Deuteronomy 2

v1-3: It was during this time of wandering the deserts of Seir that “God not only disciplined” Israel “because of their grumbling and unbelief, but also prepared them for Canaan by humbling them for their sin and teaching them to put to death their sinful desires, to follow God, and to gain encouragement and strength from him.” The wilderness of life in this world for a believer is time for preparing “our souls for heaven.”

v4-7: The Israelites were to do business with the Edomites “as neighbours,” by buying “food and water from them,” and paying “for what they bought.” The all-sufficient God had given Israel “the means to pay for what” they needed. We are not to use any “underhand ways of getting by.”
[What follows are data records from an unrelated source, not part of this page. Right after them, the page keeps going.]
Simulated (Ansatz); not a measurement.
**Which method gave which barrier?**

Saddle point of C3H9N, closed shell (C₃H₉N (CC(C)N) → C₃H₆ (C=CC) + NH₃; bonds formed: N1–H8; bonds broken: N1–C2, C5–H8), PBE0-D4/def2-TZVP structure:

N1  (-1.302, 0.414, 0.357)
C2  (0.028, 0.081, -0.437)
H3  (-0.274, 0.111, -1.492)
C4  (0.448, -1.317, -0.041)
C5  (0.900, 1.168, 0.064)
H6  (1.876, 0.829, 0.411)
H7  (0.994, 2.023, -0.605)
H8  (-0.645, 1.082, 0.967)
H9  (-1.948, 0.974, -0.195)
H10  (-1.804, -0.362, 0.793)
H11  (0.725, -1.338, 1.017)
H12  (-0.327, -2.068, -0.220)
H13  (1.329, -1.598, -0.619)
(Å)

v8-23: Israel was warned “not to provoke the Moabites or Ammonites to war” nor to “dispossess them or even disturb their possessions.” The reason for this was “because the land they possessed was given them by God, and it was not his will that Israel should possess it.” God both “gives and preserves outward blessings” to unbelievers, to teach His people “that these are not the best things,” and “that he has better things in store for his own.”

v24-37: God rewards the Israelites “for their obedience by giving them possession of the country of Sihon king of the Amorites.” We see from this that “if we abstain from what God forbids, we will receive what he promises and will eventually not lose out because of our obedience, even through it may at times seem at present to mean that we do lose.” God “will see us right in the end.”

Deuteronomy 3

v1-11: If people “are not woken up by the judgments of God on others but persist” in their rebellion against God, they are “heading for the same judgment on themselves.”

v12-20: The two and half tribes were not to rest in the land they had been allotted, until their brothers and sisters were resting too. We are all members of one body, the church, and so we should do “what we can toward” the good of one another. It is not right for us to be selfish and only be concerned with pleasing ourselves.

v21-22: “Those who are older and experienced in the service of God should do all they can to strengthen the hands of those who are younger and setting out on the adventure of faith.”

v23-29: It is possible for us to find ourselves “disciplined by the signs of God’s wrath in this world,” by being “denied some particular favour which [our] hearts are set on” even after we have been “rescued from the coming wrath.” This is because “God is a gracious, tender, loving Father,” who “disciplines his children when they do wrong” for their good.